HACKER Q&A
📣 flownoon2

Does your work involve using data to make falsifiable predictions?


I've been a Data Scientist in some form for nearly 15 years, as a PhD student as well as at various industry and NGO jobs. My work post-PhD has been with various DaaS start ups that try to sell some sort of data driven "insight" to customers, which honestly involves a lot of iterating on making results "look right".

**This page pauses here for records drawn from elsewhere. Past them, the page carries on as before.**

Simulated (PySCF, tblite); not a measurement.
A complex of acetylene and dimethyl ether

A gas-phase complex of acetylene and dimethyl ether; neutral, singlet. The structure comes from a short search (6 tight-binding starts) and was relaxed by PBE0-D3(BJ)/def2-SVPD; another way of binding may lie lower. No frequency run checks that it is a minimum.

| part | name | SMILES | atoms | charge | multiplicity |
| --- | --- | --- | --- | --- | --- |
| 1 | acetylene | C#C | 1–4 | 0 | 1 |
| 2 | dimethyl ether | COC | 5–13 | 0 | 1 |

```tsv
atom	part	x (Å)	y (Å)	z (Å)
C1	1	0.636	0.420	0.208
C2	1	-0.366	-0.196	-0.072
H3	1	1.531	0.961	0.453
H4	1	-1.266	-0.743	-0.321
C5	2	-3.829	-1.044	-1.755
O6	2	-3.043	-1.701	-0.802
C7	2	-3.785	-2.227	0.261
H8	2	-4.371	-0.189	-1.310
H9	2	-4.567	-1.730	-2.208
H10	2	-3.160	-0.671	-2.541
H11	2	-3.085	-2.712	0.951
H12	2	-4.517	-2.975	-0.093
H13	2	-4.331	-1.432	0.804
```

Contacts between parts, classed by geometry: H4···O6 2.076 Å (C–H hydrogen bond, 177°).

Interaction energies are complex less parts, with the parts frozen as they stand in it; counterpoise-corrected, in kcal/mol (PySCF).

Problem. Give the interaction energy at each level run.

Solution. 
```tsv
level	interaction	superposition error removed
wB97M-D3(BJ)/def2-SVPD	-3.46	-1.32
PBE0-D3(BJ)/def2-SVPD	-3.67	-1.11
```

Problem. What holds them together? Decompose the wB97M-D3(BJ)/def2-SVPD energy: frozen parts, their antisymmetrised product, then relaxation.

Recently I read a great analysis [1] of the climate analytics industry that really cast a lot of the work I've ever done in a new light. There are lots of start ups selling forecasts about the future risks of hurricanes, floods, wildfires, etc, for the year 2050 or even 2100. The issue is that there is no way for a customer or even a data producer to know the accuracy of those forecasts, at least not for another 30-80 years. Other industries I've worked in have similar problems of selling predictions that can't be readily tested. In such a context, there aren't really incentives for the business to invest in good data science, and there isn't even a way for a data scientist to _know_ if they're doing good data science.

Realizing that a lot of my career I've been pretty much a glorified used car salesman has really changed the way I see a lot of my work, and I'm considering a career switch.

Do any of you work in jobs that involve making falsifiable forecasts, and how do you like your jobs? Is there anything out there besides finance or optimizing for clicks on ads?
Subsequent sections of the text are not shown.